John Kenneth (JK) Galbraith was a Canadian and American economist, public official, and diplomat, and a leading proponent of 20th-century American liberalism.
JK Rowling is the well-known author of children’s fiction.
Ro(bert) Galbraith is the pseudonym chosen by Rowling to publish a series of pleasingly old-fashioned detective novels. This is the first.
At first, I couldn’t quite believe what I was reading. Descriptions of the familiar wreckage of the Crossrail building works at the end of Tottenham Court Road? An office in Tin Pan Alley (Denmark Street)? An unwanted temporary secretary who turns out to be frighteningly competent? A down-at-heel (down one heel, anyway) detective who mostly handles divorces but finds himself investigating a murder?
Check, check, check. After a while, you just go with it. It’s fun. She’s having fun. He’s down at heel, you say? Correct. He’s so down at heel, he has to wear a prosthetic leg. Boom-tish.
I started reading this on the weekend that Peaches Geldof died. The story concerns a supermodel who has died of an apparent suicide. There’s a feeding frenzy in the press, everyone poring over pictures of her. Phones were hacked. It was quite disconcertingly real, given the familiar London settings.
I’ve never read any Harry Potter. But I like a good detective novel, and what I like about this is that it’s unashamedly in love with the genre. Detectives are unlucky in love, hopeless at relationships, damaged, but still better than the sweaty doughnut munchers who miss all the clues and don’t investigate properly.

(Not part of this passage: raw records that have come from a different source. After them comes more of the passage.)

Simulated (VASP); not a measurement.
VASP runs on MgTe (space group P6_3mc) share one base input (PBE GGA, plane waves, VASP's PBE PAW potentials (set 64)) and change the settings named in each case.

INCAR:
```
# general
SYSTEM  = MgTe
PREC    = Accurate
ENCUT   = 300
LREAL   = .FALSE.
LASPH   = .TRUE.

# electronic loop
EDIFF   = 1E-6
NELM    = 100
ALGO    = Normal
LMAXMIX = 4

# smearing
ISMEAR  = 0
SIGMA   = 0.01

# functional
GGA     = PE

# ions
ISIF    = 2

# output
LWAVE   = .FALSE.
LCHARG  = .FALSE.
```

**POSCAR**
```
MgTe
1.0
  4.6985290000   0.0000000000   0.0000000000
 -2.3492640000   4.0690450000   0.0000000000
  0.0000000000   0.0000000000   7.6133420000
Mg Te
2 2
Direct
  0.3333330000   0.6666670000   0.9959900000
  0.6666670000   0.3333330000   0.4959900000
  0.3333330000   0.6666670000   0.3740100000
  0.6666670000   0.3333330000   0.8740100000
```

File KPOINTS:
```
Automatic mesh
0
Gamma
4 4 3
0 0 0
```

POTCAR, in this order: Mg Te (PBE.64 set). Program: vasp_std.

I’m not going to blast this for being clichéd, because it’s too much fun. And what Galbraith/Rowling has obviously spotted is that nobody does this kind of thing anymore. A good old-fashioned yarn, featuring a detective with an office, and a secretary, a pile of pot noodles, and a camp bed in the corner.
This is the antidote to the fashion for the doom-laden grimness of Scandi-noir. Very enjoyable.